Tuesday, January 04, 2011

Said the Trump

I was fired a couple days ago.

I’m not going to lie, I’m irked. I’m vexed. I’m even perturbed. Partly this is because I assumed, and we all know how assuming turns out. I knew that the Sunday School President was getting released because he was moving out of the ward boundaries, and I assumed that as the only counselor, I’d become the Sunday School President. Also the fact that I’ve been president before and that I was doing all the scheduling and much of the presidenting already contributed to my assumption. It didn’t really occur to me when I was called into the bishopric’s office that I was going to be released. I wasn’t expecting it, and wasn’t prepared for it.

I am now a member of the temple committee. My concerns are numerous.

I haven’t been in a committee since, I’d guess 2000. It’s not that I’m not a team player, I just don’t enjoy committees. I hate being partially in charge of something. I’d like to be responsible for it, or not responsible for it, not responsible for 12% of it. I like to try out new styles/programs. I like to be in-the-know and I like to make decisions. In short, it sounds like I’m not a team player.

It’s not that I don’t like temples. They’re just my least favorite mission of the church. And I’m not overly fond of missionary work.

I was asked to help with the temple prep course, and I can’t tell whether this was because they liked my teaching style in Sunday School or wanted to cut my influence from 90 people to 5.

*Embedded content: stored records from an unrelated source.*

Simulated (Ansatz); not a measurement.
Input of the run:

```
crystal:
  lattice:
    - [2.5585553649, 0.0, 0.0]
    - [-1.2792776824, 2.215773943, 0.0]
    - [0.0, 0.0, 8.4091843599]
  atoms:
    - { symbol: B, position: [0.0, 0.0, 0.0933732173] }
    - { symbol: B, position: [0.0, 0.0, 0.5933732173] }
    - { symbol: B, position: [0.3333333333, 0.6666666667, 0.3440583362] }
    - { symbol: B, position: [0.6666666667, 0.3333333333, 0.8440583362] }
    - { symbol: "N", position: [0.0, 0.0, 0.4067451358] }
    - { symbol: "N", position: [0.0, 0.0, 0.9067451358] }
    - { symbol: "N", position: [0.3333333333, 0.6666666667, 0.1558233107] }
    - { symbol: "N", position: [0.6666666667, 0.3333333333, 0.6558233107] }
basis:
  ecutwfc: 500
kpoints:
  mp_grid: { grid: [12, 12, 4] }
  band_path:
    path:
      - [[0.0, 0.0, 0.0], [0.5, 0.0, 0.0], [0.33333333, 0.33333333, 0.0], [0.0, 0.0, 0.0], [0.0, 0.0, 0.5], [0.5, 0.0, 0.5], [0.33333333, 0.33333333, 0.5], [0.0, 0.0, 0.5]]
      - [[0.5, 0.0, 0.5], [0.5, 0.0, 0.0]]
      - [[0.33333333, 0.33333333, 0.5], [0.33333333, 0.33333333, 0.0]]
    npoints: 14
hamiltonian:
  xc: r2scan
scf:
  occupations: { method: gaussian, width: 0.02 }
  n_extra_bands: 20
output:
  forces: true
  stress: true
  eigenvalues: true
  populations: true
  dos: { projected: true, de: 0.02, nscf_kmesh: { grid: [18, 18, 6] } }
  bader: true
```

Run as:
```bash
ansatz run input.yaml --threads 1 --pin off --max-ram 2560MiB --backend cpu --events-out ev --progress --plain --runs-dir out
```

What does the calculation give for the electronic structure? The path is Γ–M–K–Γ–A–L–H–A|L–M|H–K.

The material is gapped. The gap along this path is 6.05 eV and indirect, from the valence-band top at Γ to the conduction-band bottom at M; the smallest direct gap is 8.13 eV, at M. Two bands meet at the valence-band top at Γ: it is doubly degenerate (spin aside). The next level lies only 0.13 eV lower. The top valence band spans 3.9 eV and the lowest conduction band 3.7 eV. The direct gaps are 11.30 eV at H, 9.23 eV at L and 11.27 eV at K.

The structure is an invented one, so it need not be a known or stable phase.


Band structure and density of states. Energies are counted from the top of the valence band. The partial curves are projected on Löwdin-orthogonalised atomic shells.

I realize this post sounds bad, but I’m writing it anyway because I think it’s interesting. We are specifically told not to aspire to positions in the church and in my mind I had rarely done that. I did on my mission, mostly when I was a greenie on a bicycle and dreaming of an AP’s Taurus. But since then, “moving up the ranks” hasn’t mattered to me. I don’t feel like being in charge of FHE or Activities, or Sunday School was ever about being promoted. Perhaps because no one is impressed by those callings. Being single, there really isn’t anything above Elders Quorum President, and I don’t even want that calling.

But I have liked being in charge of things for the last decade, and will miss that. I felt like I had a good benchmark of how I was doing. I could tell if people liked the activities better, or if more people came to Sunday School. I have no way of telling how well I’m a temple committee member.

People often express how receiving a new calling can be overwhelming. They say they don’t know how they’re going to do it. Being an egomaniac, that thought doesn’t concern me. I know I can do this calling. I’m just not very motivated. I feel like I was doing something I liked and was good at, and am now doing something I don’t particularly like, and I’m not sure you can be good at.

Which may be the point I suppose. IF I was an excellent teacher/leader and thus have learned what I needed to learn from that experience, THEN it would make sense for me to now do something else. The fact that I don’t particularly like it may well be the point, since of course I should like it. And if I was bad at it, I'd been bad at it for the last couple years, and why make people suffer for any longer. And while I used Sunday School as a bit of a crutch to make sure I did my scripture study, I now have much more immediate reason to be doing my temple work. I just wish I hadn’t been fired to get my attention.

1 comment:

Anonymous said...

I'm going to be honest about this. Being entertaining and liked is not the same as being a good teacher. You may have packed the room, but often your lessons were irreverent and disruptive. Don't get me wrong, I love the Die Hard movies, but is Sunday School the appropriate place to be referencing them? I don't think so. I'd rather have a boring teacher that spends the lesson focusing on the spirit than an entertaining one who doesn't.